Year of Stories Chapter 8 Part One:Cannons, Culture and the Clashing of Kings


By Gwen Sinclair

Referencing the archeological studies of the 80s and 90s1, our Chronicles of Castle Hill have now reached the period between 1449-1589. This chapter covers the earlier part of this period beginning around the early reign of King James II (1437-60), exploring his life, and later, those who went on to look after Dundonald Castle on behalf on his son, King James III (1460-.88).

In the morning light of perfect tranquility, it is every man’s stumble to imagine it otherwise.
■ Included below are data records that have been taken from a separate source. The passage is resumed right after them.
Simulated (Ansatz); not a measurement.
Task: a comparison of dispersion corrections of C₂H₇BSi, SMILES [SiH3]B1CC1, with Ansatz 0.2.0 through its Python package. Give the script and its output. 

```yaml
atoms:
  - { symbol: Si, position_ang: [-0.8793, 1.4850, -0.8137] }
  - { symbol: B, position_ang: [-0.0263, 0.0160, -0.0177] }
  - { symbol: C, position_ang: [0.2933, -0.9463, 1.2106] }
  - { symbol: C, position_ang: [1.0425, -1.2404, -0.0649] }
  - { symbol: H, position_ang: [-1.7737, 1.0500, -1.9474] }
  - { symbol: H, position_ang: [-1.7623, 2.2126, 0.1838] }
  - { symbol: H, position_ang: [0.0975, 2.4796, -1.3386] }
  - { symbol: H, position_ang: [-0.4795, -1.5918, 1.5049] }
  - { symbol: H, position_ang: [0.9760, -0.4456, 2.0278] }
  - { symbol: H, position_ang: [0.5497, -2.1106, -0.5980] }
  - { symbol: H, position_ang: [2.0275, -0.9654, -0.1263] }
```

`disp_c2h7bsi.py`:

By the mid 15th century, the traditional seat of Stewart power at Dundonald, together with rest of their lands, and the kingship of Scotland, had all now passed to King James II at the tender age of only 6 years old. This was the time when the Renaissance period was said to have begun its journey of roughly 3 more centuries where historical discourse finds mention of great thinkers, writers, scientists and artists, progressing from the presupposed time of medieval superstition, bloodshed and ignorance. 

King James II

Indeed huge advancements in communication were brought to Europe by Johannes Gutenberg’s (c1400-1468) invention of the printing press in 1450, now regarded as a milestone in human development, and one year later, at the age of 14, James II arranged for Pope Nicholas V (1397-1455) to issue a papal bull for the foundation of the University of Glasgow as a centre for learning. This followed on from Scotland’s first University established at St Andrews in 1413, during the time that his father, James I (1406-37) was in captivity in England. This may add weight to the general assumption of an age often described as the beginning of civilisation. However, given the events of this chapter, which follow the closing paragraphs of the previous chapter where the heinous crime of regicide was viciously delivered to end the life of the then owner of Dundonald Castle, King James I in 1437, we could well be hard pushed to accept this analogy in its entirety…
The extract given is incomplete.